Kathmandu, 24 Dec. On the first week of current fiscal year (2074/75) the average Treasury Bill rate was 0.509%. It was below one percent till first week of second month of current fiscal year. Upward pressure was observed then after.
However it was able to maintain below 2 percent till first week of fourth month of current fiscal year. As liquidity pressure increased during fourth month, the pressure on rate was felt. The average T. Bill Rate took off and reached at 4.12 within last two weeks of the fourth month. Currently it is flaying at higher altitude at around 6 percent.
It expected that it will reach to another high of 8.5% within next few weeks. If Nepalese Central Bank and Ministry of Finance do not handle it properly, it is likely to cross 10% on or before end of seventh month of this year (i.e mid-February 2018). Nepalese fiscal year start from mid-July each year.
For the current fiscal year, Government of Nepal had allocated NPR 30.71 billion for interest payment, assuming TBill rate will remain below one percent. Situation has changed dramatically and if MOF and NRB do not make any policy response government will have to allocate additional NPR 70 billion towards interest payment. This will further reduce the capacity of Government to invest in infrastructure.

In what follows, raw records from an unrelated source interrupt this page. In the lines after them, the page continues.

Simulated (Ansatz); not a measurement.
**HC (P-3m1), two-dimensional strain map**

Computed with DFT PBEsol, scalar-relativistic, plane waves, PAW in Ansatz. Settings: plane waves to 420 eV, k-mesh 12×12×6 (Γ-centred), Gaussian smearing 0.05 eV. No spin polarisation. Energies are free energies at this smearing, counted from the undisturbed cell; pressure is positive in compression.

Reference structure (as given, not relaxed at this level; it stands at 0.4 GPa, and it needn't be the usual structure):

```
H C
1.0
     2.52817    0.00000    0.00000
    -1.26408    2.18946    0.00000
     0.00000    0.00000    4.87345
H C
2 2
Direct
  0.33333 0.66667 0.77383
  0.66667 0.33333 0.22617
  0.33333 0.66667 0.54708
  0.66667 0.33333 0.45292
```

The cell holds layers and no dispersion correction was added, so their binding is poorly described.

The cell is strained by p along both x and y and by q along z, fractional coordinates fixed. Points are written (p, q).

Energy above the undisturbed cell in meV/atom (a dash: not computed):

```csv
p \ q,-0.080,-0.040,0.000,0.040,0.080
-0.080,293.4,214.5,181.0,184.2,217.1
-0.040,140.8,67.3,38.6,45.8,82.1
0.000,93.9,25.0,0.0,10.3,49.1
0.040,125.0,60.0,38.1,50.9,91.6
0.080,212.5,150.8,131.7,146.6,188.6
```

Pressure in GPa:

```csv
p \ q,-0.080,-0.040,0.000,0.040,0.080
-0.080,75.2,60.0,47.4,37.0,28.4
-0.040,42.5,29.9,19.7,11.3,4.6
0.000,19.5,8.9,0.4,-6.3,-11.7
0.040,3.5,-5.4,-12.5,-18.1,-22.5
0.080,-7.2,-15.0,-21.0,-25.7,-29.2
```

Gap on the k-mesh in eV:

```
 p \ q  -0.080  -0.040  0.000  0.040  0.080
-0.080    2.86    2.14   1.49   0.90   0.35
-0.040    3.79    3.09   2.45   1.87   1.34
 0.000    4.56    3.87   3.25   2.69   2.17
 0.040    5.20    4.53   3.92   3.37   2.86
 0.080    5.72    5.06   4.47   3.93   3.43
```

Higher interest yield on Treasury bill may be blessing in disguise. Assuming Net Interest Spread of 4%, if average yield of T. Bill crossed 6% then, the Net Interest Yield of BFIs will improve by 0.9%. However, average lending rate and average deposit rate will likely to rise further.
We feel that NRB should immediately take appropriate action to reduce unprecedented movement on Interest rates. NRB should revisit it’s policy stance on liquidity.